So, is the Cadillac CT6 Plug-in Plush and Swanky or Bizarre Chevrolet Grade?
Depends on perspective. Let's say you are coming from an S550e or another German über sedan, then you may be let down by the Cadillac. Take it away Motor Trend:
You get a lot of car for $76,000 compared to the Porsche Panamera 4 E-Hybrid, Mercedes-Benz S550e, and BMW 740e—but there are plenty of places where Cadillac misses the high bar the Germans have set (the 530e plug-in is also available for those who don’t mind a smaller back seat). The interior, for all its creature comforts, doesn’t have an interior design that’s as inspired as the Germans.
Not only is the design arguably too safe, but the material choice is frankly bizarre.
There’s an old rule one of my high school hockey coaches had: don’t ever eat anything with more than five ingredients on a game day because it’ll only slow you down.
The same basic rule can be applied to automotive interiors: pick three materials as your thematic elements, and stick to it. Anything else is overkill. Volvo is the master at this. The S90 features leather, wood, and a hint of aluminum. Cadillac unfortunately takes the shotgun approach with the CT6—on the dash alone there’s perforated leather, piano black trim, satin aluminum, carbon fiber, and a black walnut-looking wood. Less is more. The piano black and carbon fiber can go. A luxury flagship doesn’t need to look sporty even if it is.
Cadillac’s interior quality is all over the map, ranging from hard Chevrolet-grade plastics in spots where Cadillac doesn’t think you’ll notice (such as the door pockets) to varying grades of leather on less-trafficked touch points such as the dash tops to actually top-tier materials on the seats and steering wheel.
So, see, matter solved. The Cadillac's interior uses too diverse materials, is Chevrolet grade, and/or bizarre. It's also too safe. This is clearly obvious. Motor Trend said so.
But WAIT! Let's run some prices by you: Mercedes S550e starts at $96,600, the BMW 740e starts at $90,095, the Porsche Panamera E-Hybrid starts $99,600. What if you were coming from a car that started about the same price as the Cadillac CT6 Plug-in? Like say a Tesla?
Here's what Teslarati says:
The CT6 Plugin is a different take on the “electric car” and seeks to ease drivers into the plug-in vehicle experience, led largely by Cadillac’s mastery of luxury interior finishes. Burlwood accents in the dash stand in stark contrast to the two integrated LCD screens that land somewhere between a feature-packed leather recliner from the future and an iPad, while still being able to maintain balance. Though Tesla may own the electric luxury vehicle market today, the plushness of the CT6 reminds me (after having experienced the vehicle first-hand) that Tesla has some serious competition on the luxury front.

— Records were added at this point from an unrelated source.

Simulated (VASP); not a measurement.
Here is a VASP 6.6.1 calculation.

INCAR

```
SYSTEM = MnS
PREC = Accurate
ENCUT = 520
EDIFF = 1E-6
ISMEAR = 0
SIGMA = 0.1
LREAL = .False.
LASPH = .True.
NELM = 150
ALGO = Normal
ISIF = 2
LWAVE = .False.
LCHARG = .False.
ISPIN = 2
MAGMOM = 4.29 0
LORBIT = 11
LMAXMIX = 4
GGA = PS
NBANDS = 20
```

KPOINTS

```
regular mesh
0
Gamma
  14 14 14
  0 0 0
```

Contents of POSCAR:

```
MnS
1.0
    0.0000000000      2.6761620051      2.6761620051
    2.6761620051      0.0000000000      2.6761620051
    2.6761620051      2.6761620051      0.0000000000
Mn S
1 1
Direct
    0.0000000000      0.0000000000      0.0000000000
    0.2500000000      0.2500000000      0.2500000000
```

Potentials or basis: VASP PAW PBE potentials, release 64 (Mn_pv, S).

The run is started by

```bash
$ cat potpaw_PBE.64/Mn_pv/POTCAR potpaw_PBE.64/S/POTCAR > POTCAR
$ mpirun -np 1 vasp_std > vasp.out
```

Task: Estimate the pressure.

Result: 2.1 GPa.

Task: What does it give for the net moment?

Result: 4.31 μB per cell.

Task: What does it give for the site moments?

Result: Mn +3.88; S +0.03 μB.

Having said that, the CT6 is no Tesla. This is not the much famed “Tesla killer” nor does it aim to be. The new Cadillac CT6 plug-in is a luxury ride that gives customers who want all the creature comforts of a Cadillac blended together with the latest and greatest high tech features like electric propulsion, lithium-ion batteries and intelligently designed LCD screens chock full of data.
Or for that matter this Bloomberg reviewer who compared the CT6 favorably to the Tesla. The article is subtitled: The New CT6 Hybrid pairs a little electricity with a lot of swank
Instead, I selected “sport” mode, nudged the gauge firmly into the gasoline zone and slalomed south on the Saw Mill River Parkway. The CT6, like all of Cadillac’s current sedans, is a joy to drive. The suspension and steering are firm and tight, respectively. For a big car, there’s little listlessness or body lean, and the heavy battery bolted on top of the rear axle planted the car as it pushed through turns.
The burled wood of the dash makes one feel as if they are piloting a vintage cello.
The 2-liter turbo engine is eager and athletic, occasionally drawing a further boost from the dual electric motors. With the regenerative system set to the most aggressive of four settings, I seldom touched the brake.
The interior trimmings, meanwhile, put Tesla to shame. The seats, in particular, are sublime in cinnamon. The burled wood of the dash makes one feel as if they are piloting a vintage cello. It’s all a notch below Porsche’s new Panamera cockpit, but still pure luxury in the country-clubbiest sense of the word.
Luxury is in the eye of the beholder and the beholder's check account. The Germans will always have their exquisite minimalism, and their higher price tags, and for some beholders those higher pricetags are a draw unto themselves. Tesla owners will always have their $150,000 straight line wonders, although most of them won't even have that. Most Tesla buyers might have to brag about their 250 mile all EV range, because they might feel they are missing something if they have to compare their Teslas to your Cadillac CT6 Plug-in on luxury, and when that happens they may feel silly if they mention their pricetag.